Using CopyTable to Import Source Data to an HBase Cluster

CopyTable is a utility provided by HBase. It can copy part or of all of a table, either to the same cluster or another cluster. The target table must exist first. The CloudTable client tool includes CopyTable. After deploying the client tool, you can use CopyTable to import data to a CloudTable cluster.

Using CopyTable to Import Data

Prepare a Linux ECS as the client host and deploy the CloudTable HBase client tool on it.

For details, see Connecting to an HBase Normal Cluster Using HBase Shell.

When deploying the client tool, set the ZK link to the access address (Intranet) of the CloudTable HBase cluster where the source table resides.
(Optional) If you want to copy a table to another cluster, obtain the access address (Intranet) of the target CloudTable HBase cluster.

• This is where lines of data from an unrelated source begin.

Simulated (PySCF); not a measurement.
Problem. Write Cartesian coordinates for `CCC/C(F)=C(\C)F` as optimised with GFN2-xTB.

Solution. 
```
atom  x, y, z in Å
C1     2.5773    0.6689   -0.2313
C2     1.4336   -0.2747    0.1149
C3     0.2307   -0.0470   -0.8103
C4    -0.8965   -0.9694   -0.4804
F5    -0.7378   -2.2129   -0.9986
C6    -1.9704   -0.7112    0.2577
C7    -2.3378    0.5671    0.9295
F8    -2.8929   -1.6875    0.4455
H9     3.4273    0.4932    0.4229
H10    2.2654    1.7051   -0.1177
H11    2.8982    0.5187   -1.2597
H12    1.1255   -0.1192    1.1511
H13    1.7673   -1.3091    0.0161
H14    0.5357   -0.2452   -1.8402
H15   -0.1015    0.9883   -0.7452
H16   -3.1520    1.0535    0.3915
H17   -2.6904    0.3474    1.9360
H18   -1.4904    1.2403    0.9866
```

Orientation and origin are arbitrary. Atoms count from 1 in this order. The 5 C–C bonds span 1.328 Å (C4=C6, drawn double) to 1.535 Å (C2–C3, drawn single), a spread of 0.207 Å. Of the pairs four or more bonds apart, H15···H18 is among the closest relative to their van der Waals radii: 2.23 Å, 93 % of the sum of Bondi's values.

Choose Cluster Management in the navigation pane. In the cluster list, locate the required cluster and obtain the address in the Access Address (Intranet) column.
Before using CopyTable to copy table data, ensure that the target table exists in the target CloudTable HBase cluster. If the target table does not exist, create it first.

For details about how to create a table, see Getting Started with HBase.
On the client host, open the CLI, access the hbase directory in the installation directory of the client tool, and run the CopyTable command to import data to the CloudTable cluster.

The following is an example of the command. In this example, the data in the specified 1 hour in TestTable is copied to the target cluster.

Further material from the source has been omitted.